Chromosomal Mathematics (and Grotesque Pirouettes)

Halen wet his bed this morning at 1:30. I have learned to change his pajamas and sheets without fully waking up, moving by instinct, the way you feel your way through a dark, familiar room. I peeled the Thomas the Tank Engine sheet away from the mattress, and Halen sat in his fresh nightclothes, his back against the wall, knees hugged. He said blearily to the nightlight, “I have baseball practice today.” The nightlight just palpitated. “Yep,” he assured himself. “I have baseball practice today.” The truth is, anticipation doesn’t sleep. And Halen was really anticipating his first big-kid baseball practice.

Many, many more feats than flops.
He’s wearing his stiff new Wal-Mart mitt proudly in the late-afternoon sun. We’re in pairs spread across the infield, tossing real baseballs back and forth. Nobody is catching anything, the boys because they can’t catch, the parents because the boys can’t throw either. Halen steps with the wrong foot—his back foot—when he throws. You can imagine how it looks. It’s a weird, grotesque pirouette with a baseball popping out of the top. I laugh, but I’m secretly a bit shamed. I glance furtively around through my sunglasses to see if the other parents noticed that I haven’t taught my son to throw a baseball.

Coach Chris tells Halen to play second base. Halen asks enthusiastically where second base is. The other parents in the bleachers laugh, but I know what they’re thinking: “There is no excuse for a first-grader not knowing where second base is.” Really, they’re thinking, “Cookie dough ice cream cookie dough ice cream cookie dough ice cream cookie dough ice cream,” but the truth is you irrationally feel like you failed somebody somewhere when you hear your boy tell the whole baseball diamond he’s never heard of second base.

Halen redeems himself seven minutes later when he crushes a dribbling ground ball toward first base that not a soul on the team can handle, so he ends up with an inside-the-infield home run, even though he went from first base to third via the pitcher’s mound. As he crosses home plate and I holler, “Good job, buddy!” I irrationally feel proud of myself. I can’t identify precisely why. My son just hit the world’s lamest home run. I didn’t do anything, and even I had, Halen’s baseball practice isn’t about me, right? A doting mother beside me nervously nibbles her colorful Latin fingernails and cringes every time the baseball enters a five-foot radius around her son. Out on the diamond, her boy timidly shrinks from the ball as well, and it occurs to me that our kids are just echoes of us.

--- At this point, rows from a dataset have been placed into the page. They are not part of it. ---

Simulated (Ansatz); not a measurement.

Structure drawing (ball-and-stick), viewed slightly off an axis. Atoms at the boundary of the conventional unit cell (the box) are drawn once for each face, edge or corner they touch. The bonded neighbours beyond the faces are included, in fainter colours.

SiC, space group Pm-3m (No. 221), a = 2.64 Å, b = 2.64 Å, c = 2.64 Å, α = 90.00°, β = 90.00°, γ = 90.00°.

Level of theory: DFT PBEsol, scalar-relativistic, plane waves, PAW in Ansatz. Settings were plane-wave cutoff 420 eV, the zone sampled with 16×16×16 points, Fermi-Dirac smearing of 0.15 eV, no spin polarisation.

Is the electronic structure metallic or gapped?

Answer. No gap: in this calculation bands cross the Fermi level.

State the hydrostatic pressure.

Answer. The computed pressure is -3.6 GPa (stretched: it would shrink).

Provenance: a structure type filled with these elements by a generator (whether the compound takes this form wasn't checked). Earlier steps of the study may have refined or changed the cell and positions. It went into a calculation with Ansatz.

This is an obvious exercise in chromosomal mathematics. But maybe moms and dads sometimes believe that their little boy’s feats and his flops reflect on their aptitude as parents. And, though I lack the disposition and the inclination to berate my kids’ miscues from the bleachers, in a flash of understanding, I think get why some parents do. I obviously can’t condone it—it’s ghastly behavior. But I think I at least understand, as I unconsciously, instinctively define the clumsiness or the competence of my fathering by Halen’s baseball cluelessness or his power hitting aptitude.

I look up. Halen has left his post at second base to head off the base-runner chugging toward first. The ball is somewhere in right field, so Halen just tackles the boy before he reaches the bag. Coach Chris laughs. The base-runner picks himself up and sprints toward second. “No fair!” Halen calls. He doesn’t know very much about baseball, but it’s okay because baseball is complicated. Besides, it’s turning out I don’t know very much about life, but it’s okay because life is complicated.